"Nobody wants to risk their life for a fucking greeting card … "
Not taking things that don’t belong to you is a lesson instilled in most of us from the time we’re still figuring out how to pee in a toilet. It’s wrong. It’s deceitful. It’s a crime.
But lots of adults still do it, and while most of the time it’s done so out of a necessity to eat or build wealth, sometimes grown-ass people take things just because they like how it feels.
“Dirk” is a dick. He’s also an adult who steals even though he collects around $50k a year — with no kids, few student loan payments and very little responsibility. He says he knows he’s doing well for himself, and that he doesn’t have to steal to get by. He does it because he can’t (or admits that he "doesn’t want to") stop.
He doesn’t steal wallets or electronics, though. What he takes is usually insignificant crap built by the Chinese and sold to Americans at a premium. His habit has nothing to do with value. It’s all for the thrill …
First thing’s first: Why do you do it?
"For one, it’s easy. Nine times out of ten, the people hired to watch for people like me don’t care. And really, I take candy and plastic toys and (one time I took) a greeting card. There’s a lot of nuts out there, nobody wants to risk their life for a fucking greeting card."
So is it about the adrenaline?
"Kind of. It was when I started, that’s for sure. Being 12, or 13, whatever, it’s crazy to shoplift. It’s a rush. Now though, it’s still a rush, but not a crazy rush. I suppose if I went and did diamond heists or something that would be crazy — but there’s no way I’m stepping up like that. That’s when you go to jail."

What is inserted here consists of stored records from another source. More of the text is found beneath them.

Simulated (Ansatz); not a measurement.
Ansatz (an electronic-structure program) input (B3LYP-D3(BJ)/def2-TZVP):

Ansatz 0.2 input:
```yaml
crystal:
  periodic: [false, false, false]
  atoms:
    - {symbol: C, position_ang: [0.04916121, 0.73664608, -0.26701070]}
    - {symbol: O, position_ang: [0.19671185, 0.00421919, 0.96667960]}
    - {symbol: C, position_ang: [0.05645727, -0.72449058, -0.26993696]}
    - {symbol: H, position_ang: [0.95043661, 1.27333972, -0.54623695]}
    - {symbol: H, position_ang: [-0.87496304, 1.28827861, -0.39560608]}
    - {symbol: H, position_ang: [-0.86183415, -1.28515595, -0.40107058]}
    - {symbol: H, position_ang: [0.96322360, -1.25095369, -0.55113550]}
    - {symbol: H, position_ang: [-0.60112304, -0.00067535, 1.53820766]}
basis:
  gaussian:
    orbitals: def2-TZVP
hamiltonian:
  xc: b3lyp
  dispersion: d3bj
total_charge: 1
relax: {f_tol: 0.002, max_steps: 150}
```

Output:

Have you ever been caught?
"Oh yeah, but like I said. I’m pocketing Mentos and Red Bulls and shit. I’ve never had the cops called on me, just clerks asking me to put things back. One woman in line offered to buy me a bag of chips because she thought I was hungry and in need. That kind of stung, but I declined and went somewhere else."
How do you do it? What’s your go-to technique?
"I’ll usually have my phone out — pretending like I’m talking to someone or texting someone — with what I’m going to take in the other hand. When I put my phone away, I slip whatever it is in the same hand so it looks like I’m just putting my phone in my pocket. It probably looks stupid on camera, but it seems to work."
What’s the dumbest thing you’ve taken?
"I mean, how much time do you have? [laughs] Lots of glo-bracelets, candy, Pez dispensers, stuffed animals, macaroni and cheese boxes … lots of stuff …"
Anything too big to fit in your pocket?
"Oh yeah, when I was younger, under 21, I’d go to (the grocery store) and load up one of those Styrofoam coolers with beer. Sometimes with ice too if I was really confident. Then I’d just walk out and show up to the party. It always worked. Nobody says anything when you’re confident about it. I did it probably twenty times."
Has anyone you’ve dated found out about it?
"Maybe this is why I’m single? [laughs] I mean, probably, who knows. I’ve never been in a super serious relationship though."
Do you ever feel bad about it?
"Nah, I’m not going to mom and pop stores, or local artisans or anything. I’m at Walmart, Target, Best Buy — bigger stores owned by corporations that make a fuckload of money. How can anyone feel bad about that?"
What do you want people to get out of your story?
"I don’t think there’s a lesson to be learned by shoplifting. And I don’t really have any advice. Do what you want, basically. Life goes on."